The Kamchatka cluster is named for the Kamchatka Peninsula in the far
east of Russia, and covers the subduction zone along southern
Kamchatka’s Pacific coast. The region is intensely active, most notably
with the 9.0 Mw earthquake of Novermber 4, 1952 and the 8.8 Mw
earthquake of July 29, 2025. The cluster includes both earthquakes
(indicated by larger red stars in the base map), as well as the
September 13 (7.4 Mw) and September 19 (7.8 Mw) aftershocks of the 2025
mainshock, indicated by smaller red stars in the base map, but the point
of this cluster is not to represent the full pattern of seismicity in
the region; it is to provide a framework of calibrated hypocenters which
can be a reference point for more detailed studies of the seismicity. As
in most subduction zone settings, most of the seismicity in southern
Kamchatka is off-shore and therefore is not amenable to direct
calibration because of poor azimuthal coverage. However, by careful
selection of earthquakes, including events that occurred at greater
depths (to ~190 km) in the subduction zone, a cluster with good
azimuthal coverage for direct calibration can be assembled. It is
possible to add additional events to this kernel, of course, but adding
too many offshore events destabilizes the location calibration and even
if that were not the case, the shear number of large earthquakes in this
region overwhelms the computational capacity of the relocation code.

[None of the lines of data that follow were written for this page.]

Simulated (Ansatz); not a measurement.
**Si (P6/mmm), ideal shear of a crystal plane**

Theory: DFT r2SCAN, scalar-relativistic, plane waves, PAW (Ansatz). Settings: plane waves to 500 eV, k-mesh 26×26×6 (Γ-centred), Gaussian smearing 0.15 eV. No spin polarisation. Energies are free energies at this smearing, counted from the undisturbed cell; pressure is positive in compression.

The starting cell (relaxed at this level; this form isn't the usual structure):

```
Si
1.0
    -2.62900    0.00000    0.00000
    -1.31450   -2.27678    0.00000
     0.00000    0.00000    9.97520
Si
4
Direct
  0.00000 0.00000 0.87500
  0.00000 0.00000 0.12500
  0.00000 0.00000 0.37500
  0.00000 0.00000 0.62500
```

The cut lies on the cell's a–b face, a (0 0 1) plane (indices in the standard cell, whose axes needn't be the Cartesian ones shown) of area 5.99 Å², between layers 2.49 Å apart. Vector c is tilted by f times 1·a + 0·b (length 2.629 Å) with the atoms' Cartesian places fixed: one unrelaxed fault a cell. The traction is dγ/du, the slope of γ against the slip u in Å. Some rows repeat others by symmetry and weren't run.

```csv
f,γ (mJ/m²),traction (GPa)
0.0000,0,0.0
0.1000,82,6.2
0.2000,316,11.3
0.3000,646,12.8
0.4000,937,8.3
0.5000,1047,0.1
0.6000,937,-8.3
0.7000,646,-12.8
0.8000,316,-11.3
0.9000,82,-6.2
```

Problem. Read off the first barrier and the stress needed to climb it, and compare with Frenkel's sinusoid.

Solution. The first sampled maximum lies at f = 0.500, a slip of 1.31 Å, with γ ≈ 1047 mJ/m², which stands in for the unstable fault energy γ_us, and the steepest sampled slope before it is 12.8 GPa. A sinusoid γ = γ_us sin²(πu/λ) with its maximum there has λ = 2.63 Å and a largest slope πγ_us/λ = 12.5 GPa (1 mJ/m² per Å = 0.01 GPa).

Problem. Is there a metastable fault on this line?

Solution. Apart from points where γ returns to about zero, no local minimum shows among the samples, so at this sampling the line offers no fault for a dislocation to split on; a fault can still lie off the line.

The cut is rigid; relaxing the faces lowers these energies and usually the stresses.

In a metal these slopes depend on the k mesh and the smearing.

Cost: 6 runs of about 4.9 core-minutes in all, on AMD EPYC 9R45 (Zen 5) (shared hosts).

Therefore the strategy for placing more of the seismicity of this
important seismic zone in a location-calibrated context is to first
establish this calibrated framework which includes well-recorded events
from 1952 through 2025. Then subsets of the seismicity in the southern
Kamchatka subduction zone, such as a fuller representation of the 1952
sequence, can be relocated with calibrated locations through the
indirect calibration process, making use of the reference locations
determined in this cluster. All earthquakes in the cluster have depth
control, often from both direct arrivals at short epicentral distance
and from teleseismic depth phases. After the 1952 and 2025 mainshocks,
events are selected mainly on the basis of being well-recorded
teleseismically and also having observations at local seismograph
stations that provide the azimuthal coverage needed for a stable direct
calibration. Another criterion is temporal continuity from 1952 through
2025, so that the cluster adequately represents the evolving network of
regional and global seismograph stations. Direct calibration is based on
a simplistic flat-layered crustal model which is obviously a poor
representation of the true velocity structure of a subduction zone. To
some extent the resulting increased scatter in residuals is reflected in
the uncertainties of hypocentral parameters but there is undoubtedly
some remaining systematic bias in the hypocenters.